Source: Harvard Educational Review. Vol. 79, Iss. 4; pg. 745-755. (Winter 2009).
(Reviewed by the Portal Team)

In this essay, the author explores and discusses some common themes found in her experiences as a Latina undergraduate student. During the summer of 2008, the author conducted fieldwork in a rural town in Mexico. The author’s experiences as the only Latina student on this trip were similar to her experiences at her university and those discussed by Latina scholars.

The author considers the pros and cons of being an insider and an outsider to a rural town in Mexico, the use of Latinos as cultural brokers while denying their contributions as social scientists, and the blame she experienced for her lack of adjustment.

No Soy Gringa: Negotiating Insider and Outsider Status in Mexico

The author’s insider/outsider status at this field site in Mexico caused her peers, and in some instances the local community members, to question the degree of her insider perspective.
As a result, the author felt liminal. On the one hand, the author considered herself an insider because the author is a Mexican American (born in Houston, Texas) . On the other hand, the author also considered herself an outsider because the author didn't grow up in Mexico and her family wasn't from this region. The other students and the author were introduced as gringas to the local people, but the author considered herself Mexicana. The author had a hard time dealing with this at the beginning.

Latinas as Cultural Brokers

Outside of Mexico, there have also been instances in which her Latina perspective has caused some to question her objectivity as a researcher and her legitimacy as a young social scientist.
Despite others' dismissal of her academic contributions, like many Latinos in the academy, the author has often been used as a cultural broker. The author was invited to Mexico to provide research assistance. However, the author felt as if her peers saw her as a cultural broker rather than as a fellow scholar. Her peers expected her to translate words or phrases for them.
The author also used the findings of a survey carried out by the American Anthropological Association in 1973. According to this survey, more than half of the minority anthropologists agreed that minority scholars had been utilized chiefly as field-workers, interviewers, liaisons to an ethnic group, cultural broker-interpreter and informants (Chapter III, para. 28).

Lack of Adjustment

In addition to serving in a secondary capacity, the author is blamed for not being well-adjusted as an undergraduate student and as a student researcher abroad. The author has a general awareness of her own conflicting cultural values. Some of these conflicts have to do with separation from family, the questioning of her dedication, internal contradictions, hostilities in academia, and the perceived lack of her preparedness. Educators and scholars sometimes blame Latino/a students for their failures - suggesting that something is somehow wrong with Latino/a students, their personality, their mentality, their way of thinking, or their attitudes.

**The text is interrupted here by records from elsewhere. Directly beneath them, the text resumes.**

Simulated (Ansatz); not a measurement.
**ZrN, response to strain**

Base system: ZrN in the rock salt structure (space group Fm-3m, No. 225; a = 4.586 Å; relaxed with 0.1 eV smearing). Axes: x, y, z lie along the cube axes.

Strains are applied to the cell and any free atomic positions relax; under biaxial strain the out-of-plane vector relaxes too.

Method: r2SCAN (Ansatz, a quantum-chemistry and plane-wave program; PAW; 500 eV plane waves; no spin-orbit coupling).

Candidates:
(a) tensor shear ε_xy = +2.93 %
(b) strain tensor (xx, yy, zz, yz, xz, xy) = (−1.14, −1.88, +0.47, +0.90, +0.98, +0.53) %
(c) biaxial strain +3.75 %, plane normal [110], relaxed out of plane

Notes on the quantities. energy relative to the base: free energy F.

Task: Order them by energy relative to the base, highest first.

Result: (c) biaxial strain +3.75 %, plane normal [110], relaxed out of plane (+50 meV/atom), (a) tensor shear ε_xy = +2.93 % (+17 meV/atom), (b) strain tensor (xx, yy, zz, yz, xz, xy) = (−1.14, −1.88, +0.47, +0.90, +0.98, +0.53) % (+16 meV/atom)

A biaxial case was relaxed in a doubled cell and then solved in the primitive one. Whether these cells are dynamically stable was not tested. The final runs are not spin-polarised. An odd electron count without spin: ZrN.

Personal Survival Strategies

The author also discusses the ways she resists these obstacles through survival strategies.

In order to survive the contradictions of college, the author relies on a Latina epistemology - sobrevivencia - the ability to survive, resist, and be resilient (Villenas, 2005). In the field, the author learned to set boundaries. The author sometimes chose to ignore the other students when they called her name or asked her to translate because the author thought that some of the things they were saying didn't make sense or weren't relevant to the people with whom they were speaking. The author also chose not to walk around town with the other students.

On campus, the author has gained strength from other people. Her mentors have empowered her and given her confidence when the author wanted to give up. The author has also gained strength from the programs in which the author participates, the community projects and student organization in which the author is involved, and the constant apoyo given to her by her parents.

References
American Anthropological Association. (1973). Minority report. Retrieved April 25, 2008, from https://www.americananthro.org/

Villenas, S. (2005). Commentary: Latina literacies in convivencia: Communal spaces of teaching and learning. Anthropology and Education Quarterly, 36(3), 273-277.